When manufacturing left Kensington during the late 1980s and early 1990s, it left the door open for economic downturn. Citizens moved from the neighborhood in droves and left behind the ghosts of what used to be.

In the wake of this loss of industry and sustainability, there rose a dark and dangerous drug and criminal world in its place. Kensington lost its label as a hard-working, blue-collar place. In the neighborhood’s new era, it became known as the Badlands.

The name comes from the book, Third and Indiana, by Steve Lopez. It is a term used to describe the open-air drug markets and accompanying criminal activity that were, and are, so prevalent in the Kensington community. Unfortunately, the label stuck.

Angela Jubinville, Director of Goodlands stands outside of their

Angela Jubinville, the director of Goodlands, stood outside of its location in Kensington.

So how do you change a label?  The non-profit, Centro Nueva Creacion, had an interesting approach. In the summer of 2000, it started the Goodlands program.

Goodlands is a photography program for the youth of the neighborhood, designed to teach the children photography and allow them to show the beauty of their neighborhoods through their own photographic vision. The organization aims to dispel the Badlands title one image at a time, one child at a time.

The program, aside from just handing the students a camera, aims to teach the fundamental artistic principles involved in creating an image. The organization also focuses on poetry and creative writing to help the students better communicate their ideas and document their neighborhood.

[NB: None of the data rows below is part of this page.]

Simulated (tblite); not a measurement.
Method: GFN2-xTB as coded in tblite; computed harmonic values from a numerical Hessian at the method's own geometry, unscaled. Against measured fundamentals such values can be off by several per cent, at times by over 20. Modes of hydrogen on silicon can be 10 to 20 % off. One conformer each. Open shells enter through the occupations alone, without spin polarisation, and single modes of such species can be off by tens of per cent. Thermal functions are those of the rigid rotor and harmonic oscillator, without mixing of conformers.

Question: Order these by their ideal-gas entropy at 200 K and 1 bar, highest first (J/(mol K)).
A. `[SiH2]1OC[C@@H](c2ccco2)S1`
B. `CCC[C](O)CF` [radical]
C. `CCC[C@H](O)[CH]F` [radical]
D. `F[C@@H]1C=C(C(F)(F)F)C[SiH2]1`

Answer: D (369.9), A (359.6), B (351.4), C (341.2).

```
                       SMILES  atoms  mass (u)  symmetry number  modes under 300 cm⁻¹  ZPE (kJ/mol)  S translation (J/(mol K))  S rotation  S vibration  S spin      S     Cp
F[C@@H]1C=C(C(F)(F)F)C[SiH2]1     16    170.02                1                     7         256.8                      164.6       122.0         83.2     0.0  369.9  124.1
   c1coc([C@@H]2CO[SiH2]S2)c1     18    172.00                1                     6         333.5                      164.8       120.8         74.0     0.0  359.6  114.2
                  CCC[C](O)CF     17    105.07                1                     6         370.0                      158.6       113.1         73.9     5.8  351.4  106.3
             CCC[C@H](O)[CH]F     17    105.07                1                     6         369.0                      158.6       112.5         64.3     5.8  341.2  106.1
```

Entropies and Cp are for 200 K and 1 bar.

Angela Jubinville, the director of Goodlands, has been with the organization since 2007, and said she knows first hand what the program can provide the community. “We’re very well received in the community . . . a testament to that is we always have a lot of kids enrolled in the program . . . our program started two weeks ago and we are already maxed out to capacity and we have a waiting list of 10 kids,” Jubinville said.

Angela Jubinville wrote down some of the objectives inside the Goodlands building in Kensington.

However, showing a direct link between community improvement and the Goodlands program is difficult to ascertain. “It is hard for me, being in it, to see those changes and that is a direction we are moving into. Measuring or creating some objectives and actually getting data to show . . . the change that’s happened within the community or within the children,” Jubinville said.

And really how could you show a direct link between one organization and an entire community? There are numerous organizations in Kensington whose goal is to improve the quality of life in the neighborhood. To state equivocally that an organization has categorizable and quantifiable evidence, linking the program to direct improvement in the neighborhood, would be difficult.

That being said, there are examples to cite that would lend themselves to the notion that the Goodlands is an organization that improves the community.  “One girl, Jennifer, started the program in first grade and she is in fifth grade now. She hardly spoke any English . . . now she is an excellent reader . . . and her English is perfect. She serves a lot of the newer students coming in who struggle with English . . . by being a translator,” Jubinville said. It would be hard to say that Goodlands did not play a part in this child’s development and her willingness to give back what she has learned to the next child who might be in a similar circumstance.

Another essential part of the program is finding outlets for the students to showcase their work. It is a powerful thing to show a child that what he or she creates has value and should be appreciated by others. Also, showing their work in museums, galleries and other public places brings their work to a wider audience and hopefully begins to break down the “Badlands” label.

“We try to host at least four exhibits every year,” Jubinville said. “We’ve exhibited at the Kimmel Center, the University of Pennsylvania’s Museum of Archaeology and Anthropology . . . and every summer for the past seven years we’ve had an exhibit at the NEXUS Foundation.”  These venues ensure that the audiences experiencing their work, will be wide and varied. Those who witness some of the Goodland’s photography, just might change their view of a neighborhood they only know through reputation and a bad label.

Aside from trying to dispel the label “Badlands,” this organization measures its success through its students, and not what any outsider might think about the neighborhood. If you were to ask them, it would mean a lot more to improve one child’s future, than to rid themselves of an unjust label.